Spot effects are sounds such as door slams, telephones ringing, and glass breaking. Some spot effects have to be specifically recorded, whereas others are manufactured. There is nothing to stop you from layering several sound effects together in order to create a new and more interesting sound out of two or three old ones.

On the Shelf—Use of Effect Libraries

Large libraries of commercial sound effects are readily available on the Internet nowadays (in WAV or MP3 form), but on some projects, as we have seen, sound effects may be custom-recorded for the purpose.

In the early days of film and radio, library effects were held on analogue discs, sometimes even 78 rpm discs, and an expert technician could play several effects on separate turntables into a live broadcast in a matter of seconds. Today, with effects held in a digital format, it is easy to sequence as many effects as you like into a timeline, and therein lies the problem: it’s far too easy to overdo things.

In the Night Garden—Adding Sound Effects

I know the final soundtrack of most programmes is finished in a dub, but it can be the case that the soundtrack you produce in the edit suite goes on the air. A ‘good ear’ is required to produce a professional result, but no more so than when it comes to adding sound effects.

There is a huge danger here that you’ll be tempted to plaster on added effects that are too loud; after all, you want the audience to hear the ticking clock effect you’ve just added, don’t you? NO YOU DON’T! Remember, be subtle. No viewer should be made aware of the effects themselves, just what they do to enhance the realism of the drama.

In my opinion, many modern films are guilty of making the effects and music track too loud, and if you add this to the ‘realism’ of allowing your actors to mumble, the dialogue can become somewhat unintelligible.

There has recently been a flurry of viewer complaints about unintelligible dialogue in recent TV productions in the UK; Quirke (BBC) (2014), Jamaica Inn (BBC) (2014), and Broadchurch (ITV) (2015) have all come under fire recently for the poor quality of some of the dialogue.
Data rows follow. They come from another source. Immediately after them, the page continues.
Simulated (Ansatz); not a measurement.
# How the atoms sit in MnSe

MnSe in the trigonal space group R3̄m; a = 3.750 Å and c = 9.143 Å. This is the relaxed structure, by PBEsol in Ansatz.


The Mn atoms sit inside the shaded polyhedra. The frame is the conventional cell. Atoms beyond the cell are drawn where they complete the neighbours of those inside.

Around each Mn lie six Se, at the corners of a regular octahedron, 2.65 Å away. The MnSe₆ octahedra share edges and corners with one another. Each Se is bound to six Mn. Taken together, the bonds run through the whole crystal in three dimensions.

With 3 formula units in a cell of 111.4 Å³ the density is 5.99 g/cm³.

I’m All Right Jack (1959)—Funny Sound Effects

One of my favourite scenes in which sound effects were used to their comic best is in the film I’m All Right Jack (1959), directed and produced by John and Roy Boulting and edited by Anthony Harvey. The scene is set in a sweet factory.

Our hero, Stanley Windrush (Ian Carmichael), is being shown around the sweet-making machinery on the shop floor by the supervisor, played by Ronnie Stevens. Both the actors have to shout above the din of the machinery, which is whirring, bleeping, burping, wheezing, farting, and belching as the machines turn out vats of liquid cake mixtures and half-finished sweets. Windrush is, of course, asked to sample all the confectionary delights, with inevitable consequences.

It is a triumph for the sound department, where Chris Greenham is credited as the sound editor. Incidentally, the design department didn’t do so badly either, with all the machines having face-like features with loads of flashing lights and moving parts. A siren sounds, a bell rings, the eyes light up, and the mouths vomit the next load of a sugary, gooey liquid into a duct for the next process.

Incidentally, the film contains one of the great lines of the movies, when Fred Kite, a left-wing union leader played by the great Peter Sellers, is asked whether he’s ever been to Russia. Kite replies that he would like to visit one day, saying, ‘Ah, Russia. All them cornfields, and ballet in the evening.’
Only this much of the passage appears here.